Celgene’s stock was recently trading with a forward-looking price-to-earnings (P/E) ratio of 16 – a reasonable price to pay for a terrific business. (The Motley Fool owns shares of and has recommended Celgene.)
Ask the Fool
Q: Is the number of shares of a company that can be bought limited in any way? – H.D., Lake City, Florida
A: Yes, indeed. For starters, companies don’t have unlimited shares. They issue a certain number when they go public via an “initial public offering” (IPO), and they may issue more later, via secondary offerings. (The more shares that exist, the smaller stake in the company each one represents.) A company might have only a portion of its value in shares trading publicly, too. If its founder, for example, holds, say, 51 percent or 65 percent of the company, then she still controls it.
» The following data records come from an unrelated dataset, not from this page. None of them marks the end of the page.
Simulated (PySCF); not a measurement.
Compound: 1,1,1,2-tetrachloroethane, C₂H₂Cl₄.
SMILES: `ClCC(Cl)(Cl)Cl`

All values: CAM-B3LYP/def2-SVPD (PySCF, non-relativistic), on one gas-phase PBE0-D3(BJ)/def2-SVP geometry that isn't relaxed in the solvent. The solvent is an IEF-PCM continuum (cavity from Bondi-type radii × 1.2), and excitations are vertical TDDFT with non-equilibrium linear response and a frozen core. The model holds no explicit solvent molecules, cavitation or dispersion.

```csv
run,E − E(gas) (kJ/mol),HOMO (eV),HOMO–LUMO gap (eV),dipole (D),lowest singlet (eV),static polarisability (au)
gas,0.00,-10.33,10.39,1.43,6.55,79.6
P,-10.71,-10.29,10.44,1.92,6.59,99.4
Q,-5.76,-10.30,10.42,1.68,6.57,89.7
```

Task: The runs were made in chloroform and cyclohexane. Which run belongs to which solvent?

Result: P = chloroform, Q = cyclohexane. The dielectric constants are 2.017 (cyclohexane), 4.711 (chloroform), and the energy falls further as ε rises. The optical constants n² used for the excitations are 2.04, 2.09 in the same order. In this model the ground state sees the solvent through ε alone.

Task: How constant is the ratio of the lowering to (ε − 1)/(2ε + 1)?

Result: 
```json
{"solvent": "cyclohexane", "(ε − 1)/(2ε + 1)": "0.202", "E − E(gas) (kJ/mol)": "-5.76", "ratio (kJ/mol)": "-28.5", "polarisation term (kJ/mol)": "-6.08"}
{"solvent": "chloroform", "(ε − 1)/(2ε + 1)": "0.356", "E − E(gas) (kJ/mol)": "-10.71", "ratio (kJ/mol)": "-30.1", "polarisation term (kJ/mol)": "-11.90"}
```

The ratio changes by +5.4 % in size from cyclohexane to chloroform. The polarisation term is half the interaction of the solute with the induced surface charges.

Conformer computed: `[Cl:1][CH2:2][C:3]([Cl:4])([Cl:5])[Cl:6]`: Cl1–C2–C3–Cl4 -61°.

You could buy all available shares of a company, but by doing so, your sudden demand for the shares would drive up the price. (That’s why major investors don’t want to publicize their trading, and why they try to buy gradually, in increments.) Of course, that’s costly. Clorox, for example, has about 130 million shares outstanding, and you’d need more than $15 billion to buy them all.
Additionally, once anyone owns more than 5 percent of a voting class of shares, he must file a report alerting the Securities and Exchange Commission.
Q: Must I sell my IRA stocks when I turn 70-1/2? – T.S., Honolulu
A: You have to take “required minimum distributions” (RMDs) from traditional IRAs once you turn 70-1/2. They’re generally taxable, and you may need to sell some stocks or other holdings in the IRA to generate the cash to withdraw.
Roth IRAs have no RMDs. And if the Roth IRA is at least five years old and you’re older than 59-1/2, distributions are tax-free. Learn much more about IRAs at fool.com/retirement/index.aspx.
My smartest investment
I bought shares of Green Mountain Coffee Roasters, maker of the Keurig machines, a few years ago for $18 per share. I sold a few months later when they hit $61, stupidly taking a short-term capital gain. But the stock kept going up. Regretting my sell decision, I bought in again at $90. Then it peaked and began to tank, based on a debunked report by some bigwig analyst on Wall Street.
The fundamentals still looked good to me, so I bought more at $60 and at $40 on the way down. When shares hit $23, I held on because it still looked like a good company. I’m glad I did, because shares rose again, topping $100.
The lessons I learned were to do my own research and to buy and hold for the long term, as long as the company remains fundamentally solid. I’ve also learned to sell my poorest performers instead of my big winners. It’s OK to have a loss, as that can be used to reduce taxes. – D.K., Shelby Township, Michigan
The Fool responds: Those are good lessons. Green Mountain Coffee Roasters changed its name to Keurig Green Mountain, and in late 2015 was bought by some private investors, who paid a record-breaking premium – $92, for shares that had previously closed at $52. Long-term gains are preferable to short-term ones, as their tax rates are lower for more people.